To the public, this was enormously shocking, for the Daily Mirror was nothing if not a master of campaigning: its editor, Hugh Cudlipp, was counted among the most skilful editors in Fleet Street, and his book, Publish And Be Damned, was something of a bible for would-be champions of press freedom all over the world.

Had it not been for the financial interest it wanted to preserve in Ghana, I am sure the Mirror would have sent down its fierce columnist, Cassandra, to come and breathe fire on the government of Ghana.

But instead, Cecil King, a man whose ego was as big as his physical stature, allowed himself to be privately briefed, and he publicly disowned Timothy, and went back to London, where, in later years, he was to plot a pathetic coup against the British Prime Minister of the time, Harold Wilson.

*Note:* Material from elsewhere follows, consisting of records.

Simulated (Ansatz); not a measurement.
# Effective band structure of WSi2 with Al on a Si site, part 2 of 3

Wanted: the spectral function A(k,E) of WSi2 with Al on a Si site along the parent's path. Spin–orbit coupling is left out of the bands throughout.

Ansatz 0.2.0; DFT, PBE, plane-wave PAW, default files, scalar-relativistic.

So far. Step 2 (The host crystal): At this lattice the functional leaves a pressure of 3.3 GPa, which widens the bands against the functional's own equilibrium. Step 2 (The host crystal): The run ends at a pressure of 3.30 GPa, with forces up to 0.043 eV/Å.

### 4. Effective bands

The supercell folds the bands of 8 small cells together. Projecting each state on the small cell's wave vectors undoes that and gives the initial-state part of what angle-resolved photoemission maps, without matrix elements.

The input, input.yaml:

Timothy’s deportation started the decline of the Graphic as a force in Ghanaian journalism. The editor, Martin Therson-Cofie, was subjected to mockery in the CPP press, mainly on account of his physical stature: he was ridiculed as a “a short man with s became fairly tame and eventually left the paper. Eventually, having emasculated the paper, the CPP government bought it.

The Ashanti Pioneer a(owned by a private businessman, Mr Tsiboe) and the Ashanti Times (owned by the Ashanti Goldfields Corporation at Obuasi) were the main independent newspapers left.

But they didn’t have a tenth of the resources of the Graphic and thus could not match the coverage it provided at its best. The Pioneer, published in Kumasi, was political -- from A to B! Its political message was the same every day: the CPP Government was ruining the country and must be replaced by the Opposition (which had been transformed from the National Liberation Movement (NLM) of pre-independence days, into the United Party).

It was courageous and informative, but if one was not of its political persuasion, it was boring, in the sense that it never wrote a good word about the CPP Government.

The Pioneer had a very erudite and personable editor in Mr Sam Arthur. When the Pioneer was eventually shut down, he was lucky enough to be brought down to Accra to teach journalism at the burgeoning Ghana Institute of Journalism. Unfortunately, his most courageous columnist and Accra correspondent, Kwame Kesse-Adu, was placed in preventive detention and spent many years in prison without trial.

Unlike the Pioneer, The Ashanti Times not poli5tical-minded, though its founder, Major-General Sir Edward Spears, chairman of Ashanti Goldfields Corporation, used it to safeguard the interests of his business. It was one of the first papers I ever contributed to -- I phoned stories to it from Accra on occasion.

The actual end of the “golden age” of Ghanaian journalism occurred shortly after the passing of the Preventive Detention Act. It was marked by a strange phenomenon hitherto unknown in Ghana -- the anonymous pamphlet. Every now and then, one would come across a pamphlet, authorship unknown, pouring vitriol on the CPP Government.

Foreign newspapers also began to publish unsourced news -- generally negative in tone -- about Ghana, because their correspondents could not obtain visas to come to Ghana and see things for themselves.

Nkrumah had, meanwhile, set up his own “Guinea Press” to publish newspapers that pushed his agenda. Yet he felt the need to acquire even the by now spineless Graphic. His own papers, the Ghanaian Times and the Evening News, did not hesitate in taking on and even abusing writers, both local and foreign, who criticised Dr Nkrumah’s regime.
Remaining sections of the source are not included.